A load balancer is provided wherein packets are transmitted to a burst distributor and a hash splitter. The burst distributor consults a flow table to make a determination as to which forwarding engine will receive the packet, and if the flow table is full, returns an invalid forwarding engine. A selector sends the packet to the forwarding engine returned by the burst distributor, unless the burst distributor returns an invalid forwarding engine, in which case the selector sends the packet to the forwarding engine selected by the hash splitter. The system is scalable by adding additional burst distributors and using a hash splitter to determine which burst distributor receives a packet.

Description

    FIELD OF THE INVENTION
  • This invention relates to computer communications networks, and more particularly to load balancing traffic over communications networks.

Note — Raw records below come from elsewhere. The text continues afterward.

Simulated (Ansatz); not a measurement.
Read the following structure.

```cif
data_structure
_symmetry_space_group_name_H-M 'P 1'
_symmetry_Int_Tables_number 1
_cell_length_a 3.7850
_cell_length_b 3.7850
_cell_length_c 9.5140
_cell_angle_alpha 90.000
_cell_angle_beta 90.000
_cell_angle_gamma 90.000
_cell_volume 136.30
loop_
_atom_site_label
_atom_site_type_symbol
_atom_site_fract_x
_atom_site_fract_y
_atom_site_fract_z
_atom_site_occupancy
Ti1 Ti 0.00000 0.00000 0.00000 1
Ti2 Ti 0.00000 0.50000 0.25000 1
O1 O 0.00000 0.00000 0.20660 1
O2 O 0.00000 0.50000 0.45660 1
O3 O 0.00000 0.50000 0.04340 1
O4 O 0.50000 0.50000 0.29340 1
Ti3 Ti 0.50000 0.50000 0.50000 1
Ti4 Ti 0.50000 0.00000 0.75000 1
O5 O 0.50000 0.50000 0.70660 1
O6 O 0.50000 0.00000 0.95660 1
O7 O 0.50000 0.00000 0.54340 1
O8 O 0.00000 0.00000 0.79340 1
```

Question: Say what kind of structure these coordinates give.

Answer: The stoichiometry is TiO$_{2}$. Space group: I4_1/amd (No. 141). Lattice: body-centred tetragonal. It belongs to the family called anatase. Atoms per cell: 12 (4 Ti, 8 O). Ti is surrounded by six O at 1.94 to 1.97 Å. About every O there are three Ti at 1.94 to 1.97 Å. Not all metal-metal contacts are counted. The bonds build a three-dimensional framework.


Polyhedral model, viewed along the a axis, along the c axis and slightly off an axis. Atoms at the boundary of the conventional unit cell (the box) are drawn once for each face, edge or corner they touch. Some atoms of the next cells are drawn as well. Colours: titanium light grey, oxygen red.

  • BACKGROUND OF THE INVENTION
  • Network traffic has been steadily increasing with the widespread transmission of data, including audio and video files over such networks. The largest and most important of these networks is the global network of computers, known as the Internet, which uses routers to organize and direct traffic (i.e. packets sent from one computer in the network to another). Parallel forwarding has been used to address the performance challenges faced by such Internet routers.
  • Packet level parallel forwarding allows a router to divide its workload on a packet-by-packet basis among multiple forwarding engines (FEs) for key forwarding operations, e.g., route lookup. FIG. 1 displays a prior art multi-processor forwarding system wherein each FE 20 obtains its input from a corresponding input queue 30. Scheduler 40 distributes the workload by deciding which input queue 30 a packet should be delivered to. Even though multi-FE forwarding is a relatively simple application of parallelism, it does have its own problems, in particular, maintaining sequential delivery of packets, which is one of the hard invariants imposed (or assumed) on forwarding by the receiving systems, and which conflicts with performance goals, e.g., cache hit rates and load balancing. Bennett, et al. in “Packet reordering is not pathological network behavior” (IEEE/ACM Trans. Netw., 7(6):789-798, 1999) explains the difficult problem of preventing packet reordering in a parallel forwarding environment and its negative effects on TCP communications. Bennett et al. outlines possible solutions and points out that at the IP layer, hashing as a load-distributing method can be used to preserve packet orders within individual flows in ASICbased parallel forwarding systems; but, on the other hand, underutilization of FE's can occur with simple hashing.
  • The problem of packet reordering received enormous attention in late 2000 when the OC-192 interface released by Juniper Networks, was found to reorder packets when system load was high. A debate ensued between vendors as to whether packet reordering in the interface was a bug. Laor and Gendel, in “The effect of packet reordering in a backbone link on application throughput” (IEEE Network, 16(5):28-36, 2002), considered the packet reordering problem in a lab environment and predicted the increased use parallel processing in IP forwarding. Laor and Gendel advocated the use of transport layer mechanisms, for example TCP SACK and D-SACK, that deal with packet reordering to a limited extent, and pointed out that load balancing in a router should be done according to source-destination-pairs (and not per packet) to preserve the intended order.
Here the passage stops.